How to differentiate exponentials of Lindblad operators?

Question

Suppose I have a time evolution generate by a Lindbladian $\mathcal{L}(x)$, parameterised by $x\in \mathbb{R}$. Suppose I wish to differentiate $k$ times with respect to $x$, how do I got about this? That is, suppose I am working in the Heisenberg picture and $A$ is an operator, then how should I express the following: $$\frac{\partial^k e^{t\mathcal{L}(x)}}{\partial x^k}(A) \ \ \ \ ?$$

Answer 1

In this question, it is not very relevant that $\mathcal L$ is a superoperator and acts on an operator $A$. For any (super-) operator $L(x)$ that depends on a parameter $x$, the derivative of the matrix exponential is given as follows: $$ \partial_x \mathrm e^{L(x)} = \int_0^1 \mathrm d\lambda\; \mathrm e^{\lambda L(x)}\, L'(x)\, \mathrm e^{(1-\lambda) L(x)} . $$ (source)

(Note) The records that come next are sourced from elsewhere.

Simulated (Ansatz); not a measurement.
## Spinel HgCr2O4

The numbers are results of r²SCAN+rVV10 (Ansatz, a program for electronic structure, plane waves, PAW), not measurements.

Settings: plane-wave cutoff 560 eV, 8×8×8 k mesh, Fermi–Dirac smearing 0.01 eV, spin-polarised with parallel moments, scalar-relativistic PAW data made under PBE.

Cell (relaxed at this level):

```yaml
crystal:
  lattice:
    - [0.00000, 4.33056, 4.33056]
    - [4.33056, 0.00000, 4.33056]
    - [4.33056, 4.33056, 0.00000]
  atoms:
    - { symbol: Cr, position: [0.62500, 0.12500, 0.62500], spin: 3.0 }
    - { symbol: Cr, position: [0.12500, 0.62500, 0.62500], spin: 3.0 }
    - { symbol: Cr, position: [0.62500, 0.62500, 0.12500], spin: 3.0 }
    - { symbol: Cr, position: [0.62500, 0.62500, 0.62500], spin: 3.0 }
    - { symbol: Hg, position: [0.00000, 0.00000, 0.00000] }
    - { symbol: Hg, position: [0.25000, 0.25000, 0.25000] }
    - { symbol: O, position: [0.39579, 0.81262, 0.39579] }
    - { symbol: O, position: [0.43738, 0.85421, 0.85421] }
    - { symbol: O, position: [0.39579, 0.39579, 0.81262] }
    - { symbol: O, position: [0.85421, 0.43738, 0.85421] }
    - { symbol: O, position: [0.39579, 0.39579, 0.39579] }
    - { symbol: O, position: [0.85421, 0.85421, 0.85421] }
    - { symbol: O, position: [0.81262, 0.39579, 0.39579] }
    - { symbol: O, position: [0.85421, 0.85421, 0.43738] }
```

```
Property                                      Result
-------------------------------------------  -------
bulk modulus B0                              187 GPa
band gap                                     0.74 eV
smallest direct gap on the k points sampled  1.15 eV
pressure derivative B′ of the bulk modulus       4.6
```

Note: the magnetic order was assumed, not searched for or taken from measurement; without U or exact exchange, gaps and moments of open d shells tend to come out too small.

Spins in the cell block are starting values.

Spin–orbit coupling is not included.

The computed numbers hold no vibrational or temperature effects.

To apply this formula in your case, replace $L(x)$ by $t\mathcal L(x)$. To obtain higher derivatives, apply the formula repeatedly using the product rule inside the integral. For $[L'(x), L(x)] = 0$, the result simply becomes $L'(x)\, \mathrm e^{L(x)}$.

Finally I wanted to note that your expression $\mathrm e^{t\mathcal L} A$ strikes me as unusual. I do not know the context, but operators in the Heisenberg picture usually evolve according to the adjoint generator, i.e., $\mathrm e^{t\mathcal L^\dagger} A$.